Republicans in Congress, conservative commentators and like-minded bloggers have taken an aggressive, blame-the-media tone after recent newspaper articles that detail how the administration is monitoring international bank transfers to track terrorist financing.

Some want to charge reporters and editors with treason and espionage for publishing stories that they say compromise America's national security.

Free speech advocates say there is little legal precedent to pursue such charges, but they expect the Justice Department to soon take some sort of legal action to thwart journalistic probing of the White House's data mining.




Although President Bush promised in a speech two weeks after the Sept. 11, 2001, terrorist attacks that federal officials would work with financial institutions to trace money transfers to terrorists, last week the New York Times and other newspapers revealed details of those efforts. Bush called the disclosures "disgraceful."

"The question becomes (for the White House), 'Is this a battle we want to fight, or do we just want to scare the hell out of the New York Times?' " said Peter Scheer, executive director of the San Francisco-based California First Amendment Coalition.

Others, like Lucy Dalglish, executive director of the Reporters Committee for Freedom of the Press, said such an effort to prosecute reporters for treason for reporting on this story is "just really stupid."

The Los Angeles Times and the Wall Street Journal reported about the Terrorist Finance Tracking Program, but the New York Times has taken the brunt of the GOP blowback.

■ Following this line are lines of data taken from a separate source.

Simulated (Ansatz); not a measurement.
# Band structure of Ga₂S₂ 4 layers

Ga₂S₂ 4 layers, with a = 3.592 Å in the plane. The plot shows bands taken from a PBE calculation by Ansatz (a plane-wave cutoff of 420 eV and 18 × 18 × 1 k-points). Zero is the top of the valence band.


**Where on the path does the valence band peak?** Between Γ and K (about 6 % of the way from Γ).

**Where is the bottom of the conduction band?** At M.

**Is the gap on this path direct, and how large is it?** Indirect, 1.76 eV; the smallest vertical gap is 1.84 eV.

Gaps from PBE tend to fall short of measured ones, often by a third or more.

Rep. J.D. Hayworth, R-Ariz., wants to pull the congressional press credentials for the New York Times. Sen. Pat Roberts, R-Kan., asked the administration to assess what damage the stories caused to the tracking program. Sen. Jim Bunning, R-Ky., accused the paper of "treason," and Rep. Pete King, R-N.Y., said, "The New York Times is putting its own arrogant, elitist, left-wing agenda before the interests of the American people." King asked Attorney General Alberto Gonzales to begin a criminal investigation of the paper.

San Francisco talk show host Melanie Morgan believes that Times editor Bill Keller should be jailed for treason for approving the publication.

The maximum penalty for treason is death.

"If he were to be tried and convicted of treason, yes, I would have no problem with him being sent to the gas chamber," Morgan, whose show airs on KSFO-AM, told The Chronicle. "It is about revealing classified secrets in the time of war. And the media has got to take responsibility for revealing classified information that is putting American lives at risk."

The accusations of treasonous media may play well on TV shoutfests like MSNBC's "Hardball," where Morgan appeared this week, and on the conservative-friendly FOX News, but legal experts say the administration has little legal precedent to prosecute journalists under the 1917 Espionage Act.

"It's never been tried before," said Dalglish, whose nonprofit organization provides legal advice to reporters. Still, she's noticed that the reaction to the recent bank transfer stories "seems highly organized. More coordinated than it usually is, and targeted at the New York Times."

The reason, hypothesized Dalglish, Morgan and other media-watchers: The White House is angry at the New York Times for repeatedly breaking stories that reveal covert surveillance programs. In December, the Times reported that the National Security Agency was conducting warrantless monitoring of U.S. phone calls in the pursuit of suspected terrorists.

"The press is the only watchdog left, because Congress isn't overseeing these programs," Dalglish said. "These seem like a diversionary tactic by the White House. They need to point the finger at somebody to keep people from talking about the war in Iraq. So they're pointing it at the media."

Regardless, the conservative critique of the Times and other media outlets may have worked, at least temporarily, as political diversionary tactic.

As the focus centers on whether to blame the leak and the leakers, any national debate that may have occurred over the ethics of federal officials peeking at bank transfers has been obscured by a red-versus-blue media scrum. The question has become: Was it right to publish the story?

"By now, it's undeniable: The New York Times is a national security threat," began a piece in the July 3 edition of the conservative Weekly Standard defending the administration's program. "So drunk is it on its own power and so antagonistic to the Bush administration that it will expose every classified antiterror program it finds out about, no matter how legal the program, how carefully crafted to safeguard civil liberties, or how vital to protecting American lives.

"Al Qaeda has long worked to manipulate the media in its favor. It can disband that operation now, knowing that, unbidden, America's most powerful newspaper is looking out for its interests," the article concluded.